Pam: This is Fighting for What’s Right with personal injury attorney Barry Doyle.
So Barry, one of the things I always thought was whoever got the ticket would be considered to be at fault for the accident. Is that true?
Barry: That’s one of those things that it seems like it should be true, but it actually isn’t. What the law in Illinois is is that if somebody gets a ticket after an accident, the fact that somebody got a ticket doesn’t come into evidence unless the person pleads guilty to the charges in the ticket. So if you receive a ticket after an accident and you plead not guilty to the ticket, even if you’re convicted in a traffic court hearing, the fact that you got a ticket doesn’t come into evidence because you didn’t plead guilty to the charges in the ticket. This isn’t to say that the fact that somebody got a ticket isn’t considered by the insurance company in considering the issue of fault, but it doesn’t come into play in a later civil case. It’s certainly helpful if the other party got a traffic ticket, but it’s certainly not dispositive of the issues in the case.
Pam: So what do you recommend to people who have gotten a traffic ticket after an accident?
Barry: First off, if you’re facing major charges after a traffic accident it may very well be worthwhile getting a consultation with a traffic ticket lawyer to address whatever the charges, those are. Past that, the one thing that you want to be very careful to do is plead not guilty to the charges in the ticket, because that insures that the fact that you got a ticket will never come into evidence if there’s ever a trial relating to your accident. A lot of people fear the consequences of getting convicted in traffic court, that they’re going to have to pay a bigger fine. It really isn’t that big of a difference between what happens if you plead guilty versus not guilty of the most part in traffic court. But the consequences of having that traffic ticket come into evidence in a civil case really can be kind of devastating. You want to avoid having that happen by making sure that you plead not guilty to the charges in traffic court.
And the other thing that you have to keep in mind is that the only thing that really matters are charges that relate to the actual cause of the accident itself. So something that’s not a cause of the accident, like a seatbelt charge, you shouldn’t worry so much about that.
Pam: Wait, what about seat belts?
Barry: One of the weird quirks in the law in Illinois is that the use or non-use of a seatbelt technically isn’t admissible in a civil case relating to a car accident. The thought behind that is that it’s not considered contributory negligence on the part of an accident victim to not be wearing a seatbelt, because that didn’t actually cause the collision. So it doesn’t get to come into evidence at all. So the fact that somebody isn’t wearing a seatbelt at the time of the accident really never comes into evidence in a later civil trial.
Pam: So what do you recommend to people when the other driver gets the ticket?

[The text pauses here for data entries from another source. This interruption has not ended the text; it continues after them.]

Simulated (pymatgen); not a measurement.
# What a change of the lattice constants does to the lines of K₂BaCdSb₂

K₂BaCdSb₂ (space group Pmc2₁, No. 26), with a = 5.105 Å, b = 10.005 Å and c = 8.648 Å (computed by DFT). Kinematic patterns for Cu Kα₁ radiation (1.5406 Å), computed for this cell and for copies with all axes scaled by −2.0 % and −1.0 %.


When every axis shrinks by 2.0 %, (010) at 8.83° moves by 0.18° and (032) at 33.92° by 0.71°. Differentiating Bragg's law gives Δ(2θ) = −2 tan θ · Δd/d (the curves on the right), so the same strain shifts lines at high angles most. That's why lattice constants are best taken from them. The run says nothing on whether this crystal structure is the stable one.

Barry: So if you’re the one who’s involved in the accident and the other driver gets the ticket, the thing that I recommend to my clients is that when there is a traffic court hearing that you show up. Because if you don’t show up for the traffic court hearing, the ticket will almost always be dismissed. If you’re there the proceedings go ahead on the traffic ticket and there’s always a reasonable chance that that other driver’s going to pleading guilty to the charges in the ticket, which allows the fact that they got a ticket to come into evidence in a later civil case. And that can really be a pretty powerful point of leverage in trying to get your case resolved on favorable terms.